Saturday, March 30, 2013

In group out group biases

·         Babies (presocialization) have it with food preferences. Funny study – puppets that preferred the same food they liked (compared to another food) got helped or harmed by second puppet.  They liked the helper, not the harmer.  But the opposite happened when the first puppet preferred the other food better. They liked the harmer.  Studies show they notice/prefer same language to other language.  They notice gender but no research on prefer.  They don’t even notice race (yeah!).
·         Adults have it for race, gender, age, obesity – all the stereotypes.
·         Add UX Tribal Sides paper

There is an unconscious bias that can significantly impact how people interact with other people and how they interact with even modestly anthropomorphized UIs.  It is the in-group/out-group bias. 

·         When the other person/UI shares some attribute with us, we have a natural, unconscious affinity for them. 
·         When the other person/UI differs from us on this attribute, we have a natural, unconscious bias against them.  At the extremes this leads to racism, sexism, and other explicit, conscious, and even institutionalized and systemic prejudice, but that isn’t what I am talking about here.  I am talking about these subtle influences that we don’t even realize is impacting our thinking, but can impact our decisions and our behavior under the radar. 

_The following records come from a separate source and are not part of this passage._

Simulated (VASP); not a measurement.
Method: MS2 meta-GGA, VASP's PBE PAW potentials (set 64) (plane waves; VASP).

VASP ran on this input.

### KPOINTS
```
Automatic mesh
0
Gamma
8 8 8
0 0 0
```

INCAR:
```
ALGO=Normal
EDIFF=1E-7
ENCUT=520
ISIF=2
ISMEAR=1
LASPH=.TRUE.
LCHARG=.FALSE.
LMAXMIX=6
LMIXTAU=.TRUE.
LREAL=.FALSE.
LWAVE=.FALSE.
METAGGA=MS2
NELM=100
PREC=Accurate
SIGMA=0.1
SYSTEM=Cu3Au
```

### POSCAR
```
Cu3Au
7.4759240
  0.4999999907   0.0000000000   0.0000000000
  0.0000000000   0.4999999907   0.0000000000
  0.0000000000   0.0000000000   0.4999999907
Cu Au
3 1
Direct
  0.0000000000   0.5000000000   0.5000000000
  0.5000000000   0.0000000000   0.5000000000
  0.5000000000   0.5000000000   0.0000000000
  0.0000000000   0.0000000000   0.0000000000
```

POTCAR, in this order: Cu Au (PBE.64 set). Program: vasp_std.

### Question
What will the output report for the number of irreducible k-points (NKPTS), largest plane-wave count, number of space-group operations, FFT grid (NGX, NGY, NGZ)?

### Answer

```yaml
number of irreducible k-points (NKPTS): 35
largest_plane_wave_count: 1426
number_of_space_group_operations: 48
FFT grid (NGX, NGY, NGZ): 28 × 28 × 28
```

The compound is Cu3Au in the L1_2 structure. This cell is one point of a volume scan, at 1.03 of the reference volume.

At the most basic level, the in-group/out-group bias is adaptive because when we share attributes with someone, we are more likely to share basic values and preferences with them and will be better able to predict their behavior and interact with them more effectively.  So it makes evolutionary sense for us to gravitate towards entities who resemble us in ways that are somehow related to values, preferences, and behaviors.   And if they don’t share our values or preferences, watch out! But since we don’t really know what attributes about a person are relevant, this becomes a more general phenomenon – applying to any attribute that is salient.  You like the same music that I do – you must be OK. 

Then if you go out another degree of freedom, do you care how that person is treated?  If they are similar to you, and you instinctively like them, maybe you will also like a third or fourth person who treats that similar person nicely.  And perhaps you would instinctively like someone who treats the similar person poorly – maybe schadenfreude and maybe “the enemy of my enemy is my friend.”   Or a combination.

So this brings me to a recent study by Kiley Hamlin and colleagues.  She looked at infants (9-month and 14-month) so the in-group/out-group biases that they show would have emerged before culture and socialization had a chance to influence what they found salient and considered relevant.  She wanted to see what bias we were born with.  She figured they would like similar and dislike dissimilar people, or in this case rabbit-looking puppets.  But what would they think of some dog-looking puppets that either stole a ball the rabbit puppet was playing with (the mean dog puppet), or helped them retrieve it and gave it back (the nice dog puppet). 

She started the study by determining which of two foods the infant preferred.  About half preferred a cracker and half preferred a green bean.  She then showed them a rabbit -looking puppet.   In one condition, the rabbit -looking puppet preferred the same food as the infant.  In the second condition, the rabbit -looking puppet preferred the other food.  This is not a huge difference, and certainly not something that should drive an instinctive in-group/out-group bias.  But what else do infants know about?

The dog puppet was then either nice to the rabbit puppet (giving the ball back) or mean (running away with the ball).    When the rabbit puppet had preferred the same food as the infant, the infant liked the nice dog puppet more than they liked the mean dog puppet, even though the nice or mean behavior was towards the rabbit - puppet, not them.  

But the results were reversed when the rabbit puppet preferred the other food.  In this case, the infant liked the mean dog puppet better.  If you take away the food preference part of the study, you would imagine that babies would like nice dog puppets and dislike or at least like less the mean dog puppets.  But for this “out-group” rabbit puppet (what a loser – he prefers THAT food !!), they already show a prejudice – liking it when a dog puppet steals hill ball. 

The effect was larger for the 14-month old infants, so it is something that culture teaches us.  But if it is ALL cultural, then somehow it starts earlier than 9-months old.